Reliability analysis




Selected scales from the PIB were analyzed. In the case of the PIB the sample consisted of approximately 40% Black and 60% White respondents. The VPIB comprised approximately 95% Black and 5% White respondents. The KR-20 reliability coefficient was used in the case of dichotomous scored indices and the coefficient Alpha used on the interval scaled indices. The standard errors of measurement were included where available.


The PIB and Ad-PIB seem to have respectable reliability coefficients on the indices used for the specific populations included in this study, except for Indices 22 [PIB] and 3 [Ad-VPIB] which are sub-optimal. Further analyses on other samples should be executed to verify these preliminary findings. Any final conclusion concerning the Ad-VPIB’s reliability cannot be drawn until more data is available for more comprehensive analyses. All indices seem to meet the normal distribution requirements with a slight deviation on Indices 5 and 3 on the PIB. This means that the standardized scores can be used with confidence. The reason behind these slight deviations could be sampling error, measurement error or the characteristics of the population.
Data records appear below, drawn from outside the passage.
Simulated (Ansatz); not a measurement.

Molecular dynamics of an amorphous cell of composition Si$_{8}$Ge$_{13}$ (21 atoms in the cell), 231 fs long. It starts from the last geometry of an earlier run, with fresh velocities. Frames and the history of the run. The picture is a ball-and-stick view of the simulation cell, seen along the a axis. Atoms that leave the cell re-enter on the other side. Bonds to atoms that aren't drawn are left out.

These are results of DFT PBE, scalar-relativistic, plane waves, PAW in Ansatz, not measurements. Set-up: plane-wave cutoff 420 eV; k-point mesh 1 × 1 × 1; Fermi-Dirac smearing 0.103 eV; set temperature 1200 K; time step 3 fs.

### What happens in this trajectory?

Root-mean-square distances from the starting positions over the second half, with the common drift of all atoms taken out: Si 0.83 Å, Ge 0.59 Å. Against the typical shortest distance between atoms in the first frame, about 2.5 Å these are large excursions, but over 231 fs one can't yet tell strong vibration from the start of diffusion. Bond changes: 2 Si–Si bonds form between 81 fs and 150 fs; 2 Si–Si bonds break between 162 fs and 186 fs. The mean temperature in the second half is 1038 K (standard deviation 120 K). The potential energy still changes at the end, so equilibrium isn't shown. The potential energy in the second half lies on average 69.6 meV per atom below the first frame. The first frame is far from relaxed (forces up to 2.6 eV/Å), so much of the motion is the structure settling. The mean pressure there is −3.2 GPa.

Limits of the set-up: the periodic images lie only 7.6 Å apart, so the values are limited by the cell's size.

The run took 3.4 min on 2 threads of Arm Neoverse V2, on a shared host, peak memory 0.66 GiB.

The reasons for the registered distribution on Indices 3 and 5 are not clear but the nature of the group might have caused it. The standardized scores can still be used with confidence where slight deviations like these occur. Where large deviations exist, the instrument user should rely more on the raw scores until clarity is obtained concerning the reasons for the deviations. In due cause, as more candidates are assessed, clarity will be obtained on whether the deviations are due to sampling or measurement errors or due to the characteristics of the specific population. In cases where deviations are due to the characteristics of the population, standardized scores should be avoided. These may then not represent a true distribution of the raw scores. In cases where the instrument’s standard scores are based on fixed norms, calculation errors due to the inappropriate normalization of a specific group’s scores can result in decision errors.

The advantage of the PIB in this respect is the fact that raw score distributions can be monitored on a continual basis by means of the SmartStats program, with more accurate information and decisions. The actual discriminatory value estimate of an instrument based on criteria performance, can only be conclusively made if the validity of the instrument is known.